It’s raining plastic: microscopic fibers are falling from the sky

Plastic was the furthest thing from Gregory Weatherbee’s mind when he began analyzing rainwater samples collected from the Rocky Mountains.“I guess I expected to see mostly soil and mineral particles,” said the US Geological Survey researcher. Instead, he found multicolored microscopic plastic fibers.

The discovery, published in a recent study titled “It is raining plastic”, raises new questions about the amount of plastic waste permeating the air, water, and soil virtually everywhere on Earth.

“I think the most important result that we can share with the American public is that there’s more plastic out there than meets the eye,” said Weatherbee. “It’s in the rain, it’s in the snow. It’s a part of our environment now.”

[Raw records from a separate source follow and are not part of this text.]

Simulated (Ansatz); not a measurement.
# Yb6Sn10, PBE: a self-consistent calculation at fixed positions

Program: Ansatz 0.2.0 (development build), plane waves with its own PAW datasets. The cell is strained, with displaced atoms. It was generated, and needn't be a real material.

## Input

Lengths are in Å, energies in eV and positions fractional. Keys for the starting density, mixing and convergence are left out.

Rainwater samples collected across Colorado and analyzed under a microscope contained a rainbow of plastic fibers, as well as beads and shards. The findings shocked Weatherbee, who had been collecting the samples in order to study nitrogen pollution.

The results are consistent with another recent study that found microplastics in the Pyrenees, suggesting plastic particles could travel with the wind for hundreds, if not thousands, of kilometers. Other studies have turned up microplastics in the deepest reaches of the ocean, in UK lakes and rivers and in US groundwater.